Longlisted – Baileys Women’s Prize 2014
They said I must die. They said that I stole the breaths from men, and now they must steal mine. I imagine, then, that we are all candle flames, greasy-bright, fluttering in the darkness and the howl of the wind, and in the stillness of the room I hear footsteps, awful coming footsteps, coming to blow me out and send my life up away from me in a grey wreath of smoke.
In northern Iceland, 1829, Agnes Magnúsdóttir is condemned to death for her part in the brutal murder of her lover. Agnes is sent to wait out her final months on the farm of district office Jón Jónsson, his wife and their two daughters. Horrified to have a convicted murderer in their midst, the family avoid contact with Agnes. Only Tóti, the young assistant priest appointed Agnes’ spiritual guardian, is compelled to try to understand her. As the year progresses and the hardships of rural life force the household to work side by side, Agnes’ story begins to emerge and with it the family’s terrible realization that all is not as they had assumed.
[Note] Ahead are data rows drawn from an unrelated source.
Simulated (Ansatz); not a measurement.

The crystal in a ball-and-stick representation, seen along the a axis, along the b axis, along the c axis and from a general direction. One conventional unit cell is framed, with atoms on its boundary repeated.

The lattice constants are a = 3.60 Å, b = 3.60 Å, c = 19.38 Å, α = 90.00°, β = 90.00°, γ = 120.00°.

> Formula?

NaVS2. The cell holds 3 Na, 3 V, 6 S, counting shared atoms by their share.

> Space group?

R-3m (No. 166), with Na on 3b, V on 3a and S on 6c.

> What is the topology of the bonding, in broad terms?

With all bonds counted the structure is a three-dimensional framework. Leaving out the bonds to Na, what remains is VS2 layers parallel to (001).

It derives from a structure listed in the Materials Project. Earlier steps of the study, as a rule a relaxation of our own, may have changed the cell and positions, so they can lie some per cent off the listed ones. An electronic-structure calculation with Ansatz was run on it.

Based on actual events, Burial Rites is an astonishing and moving novel about the truths we claim to know and the ways in which we interpret what we’re told. In beautiful, cut-glass prose, Hannah Kent portrays Iceland’s formidable landscape, in which every day is a battle for survival, and asks, how can one woman hope to endure when her life depends upon the stories told by others?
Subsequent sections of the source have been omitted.